J.L.D. October 1, 1979

*The term Advaita Vedanta is Sanskrit. It means non-dualistic Vedanta. Vedanta, literally, means the culmination of knowledge. Veda means knowledge, and Anta means end or culmination. The Vedantins hold that all this that we see is Brahman, the one self-existent spirit, the absolute. beyond time, space and causation. Brahman is the real, the eternal truth. What we see within space and time is the transient. Basically there are two schools of thought among the Vedantins. The dualists hold that Brahman has become all this through what is called Parinama, transformation. And they hold that even in the final analysis the individual soul is different from Brahman. The Advaitins, the non-dualists (Dvaita means dual.), on the other hand, hold that Brahman only appears to have become this universe. They hold that the individual soul, through Maya (apparition), only appears to be different from Brahman, and that in reality there is no differentiation whatsoever.

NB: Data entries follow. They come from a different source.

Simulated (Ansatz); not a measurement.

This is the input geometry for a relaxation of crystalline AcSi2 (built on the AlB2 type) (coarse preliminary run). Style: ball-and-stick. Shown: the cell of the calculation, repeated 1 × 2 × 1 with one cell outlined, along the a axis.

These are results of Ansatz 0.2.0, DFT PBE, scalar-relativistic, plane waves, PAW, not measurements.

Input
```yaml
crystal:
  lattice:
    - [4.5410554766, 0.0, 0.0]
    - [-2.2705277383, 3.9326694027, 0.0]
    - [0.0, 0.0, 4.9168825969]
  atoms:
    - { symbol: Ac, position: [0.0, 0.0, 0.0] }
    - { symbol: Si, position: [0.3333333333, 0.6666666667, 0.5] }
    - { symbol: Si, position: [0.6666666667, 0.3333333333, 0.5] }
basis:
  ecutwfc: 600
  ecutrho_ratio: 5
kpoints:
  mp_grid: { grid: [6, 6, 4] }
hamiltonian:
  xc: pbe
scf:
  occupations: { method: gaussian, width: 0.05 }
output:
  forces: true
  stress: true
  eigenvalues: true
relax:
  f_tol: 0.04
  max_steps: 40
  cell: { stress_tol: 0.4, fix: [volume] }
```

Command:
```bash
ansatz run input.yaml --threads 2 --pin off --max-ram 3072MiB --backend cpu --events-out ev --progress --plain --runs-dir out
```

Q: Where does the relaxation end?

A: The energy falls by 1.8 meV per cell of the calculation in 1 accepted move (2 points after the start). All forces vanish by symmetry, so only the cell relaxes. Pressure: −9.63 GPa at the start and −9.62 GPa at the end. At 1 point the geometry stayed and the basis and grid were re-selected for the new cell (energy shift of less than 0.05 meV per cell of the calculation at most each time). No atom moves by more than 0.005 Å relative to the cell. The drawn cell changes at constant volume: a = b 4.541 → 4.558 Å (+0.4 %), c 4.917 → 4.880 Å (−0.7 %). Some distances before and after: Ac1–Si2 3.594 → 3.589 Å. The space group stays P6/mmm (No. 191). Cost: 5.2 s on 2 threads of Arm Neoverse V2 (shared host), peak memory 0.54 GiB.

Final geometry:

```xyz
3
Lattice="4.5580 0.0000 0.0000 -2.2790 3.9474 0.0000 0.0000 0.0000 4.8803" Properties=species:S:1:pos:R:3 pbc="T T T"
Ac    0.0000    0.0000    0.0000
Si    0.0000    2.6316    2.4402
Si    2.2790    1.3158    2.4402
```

**Apparitional causation is causation by appearance only, as when a rope is mistaken for a snake, or when the stump of a tree is mistaken for a man. The rope is not actually transformed into a snake, as milk may be transformed into buttermilk, or as the gravitational energy of a falling object may be transformed into its kinetic energy during the fall. According to the Advaita Vedantins, the reality (Brahman) has been seen through apparition (Maya) as this visible universe.